Critically acclaimed Italian restaurant Bocca di Lupo has introduced a series of month-long regional’takeovers’.
Famed for its regional Italian food, the popular trattoria will delve deeper into the varied cuisine, produce and techniques that span the country. During chosen months across the year (February, June and October), Bocca di Lupo will overhaul its set menus to offer a variety of dishes that celebrate the region.
On Sundays throughout the month, the private dining room will be opened up to all and transformed into a convivial feasting den, with the region’s tasting menu, banquet-style sharing tables, and informed guides to the food and wine of the region.
Kicking off the regional series for the month of February, it will be ski season at Bocca di Lupo, as Jacob Kenedy and his talented team launch the Valtellina Ski Menu.

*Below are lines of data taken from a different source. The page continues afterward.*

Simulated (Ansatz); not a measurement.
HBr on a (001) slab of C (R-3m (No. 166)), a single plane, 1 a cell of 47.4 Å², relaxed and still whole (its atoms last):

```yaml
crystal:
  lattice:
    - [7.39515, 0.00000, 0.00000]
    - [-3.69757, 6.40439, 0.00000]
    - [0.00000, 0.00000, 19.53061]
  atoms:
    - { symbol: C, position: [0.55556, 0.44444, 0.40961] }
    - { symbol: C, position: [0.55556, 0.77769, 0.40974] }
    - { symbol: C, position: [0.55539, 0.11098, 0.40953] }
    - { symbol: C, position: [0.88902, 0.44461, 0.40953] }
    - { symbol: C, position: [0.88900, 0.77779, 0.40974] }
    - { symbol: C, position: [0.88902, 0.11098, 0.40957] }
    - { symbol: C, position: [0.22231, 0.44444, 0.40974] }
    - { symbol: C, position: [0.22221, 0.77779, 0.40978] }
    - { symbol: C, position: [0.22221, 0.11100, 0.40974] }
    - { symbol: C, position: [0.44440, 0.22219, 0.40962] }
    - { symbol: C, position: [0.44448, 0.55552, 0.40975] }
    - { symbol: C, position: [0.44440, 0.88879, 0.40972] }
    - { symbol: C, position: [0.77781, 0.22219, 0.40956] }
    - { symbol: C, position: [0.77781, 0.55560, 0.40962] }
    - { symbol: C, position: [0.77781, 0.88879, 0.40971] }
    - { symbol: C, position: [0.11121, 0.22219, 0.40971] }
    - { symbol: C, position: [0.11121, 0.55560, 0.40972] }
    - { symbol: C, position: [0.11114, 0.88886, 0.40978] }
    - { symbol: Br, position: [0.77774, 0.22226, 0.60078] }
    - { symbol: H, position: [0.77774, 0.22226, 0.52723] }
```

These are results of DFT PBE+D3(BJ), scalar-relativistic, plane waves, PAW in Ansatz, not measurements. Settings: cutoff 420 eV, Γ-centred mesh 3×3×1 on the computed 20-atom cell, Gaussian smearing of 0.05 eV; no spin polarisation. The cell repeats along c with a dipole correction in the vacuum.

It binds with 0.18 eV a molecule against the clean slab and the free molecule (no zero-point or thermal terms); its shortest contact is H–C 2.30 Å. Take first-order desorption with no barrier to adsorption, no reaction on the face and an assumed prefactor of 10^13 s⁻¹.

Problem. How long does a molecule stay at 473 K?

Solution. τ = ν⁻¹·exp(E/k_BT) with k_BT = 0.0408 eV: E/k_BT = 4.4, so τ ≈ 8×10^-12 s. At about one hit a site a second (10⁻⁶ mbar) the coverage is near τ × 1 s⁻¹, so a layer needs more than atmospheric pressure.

Curated with his staff who have personal links to Lombardy, and having learned to ski in Valtellina himself, Jacob’s menu takes inspiration from the hearty, rich and indulgent foods served on the Lombardy slopes. Perfect for the winter months and typical of the mountainous area, salty beef of Bresola Valtellinese will be served with caprino (fresh goats cheese) and oil to start, followed by Pizzoccheri (buckwheat flat noodles) with butter, bitto cheese, cabbage, sage and potato.
Integral to any menu served in Lombardy, Jacob has created an authentic, comforting stew; dwarf deer marinated and stewed in red wine, spices and a touch of chocolate. To finish, a typically boozy dessert douses buckwheat, wild blueberry and ricotta layer cake in barrel- aged Muscat grappa.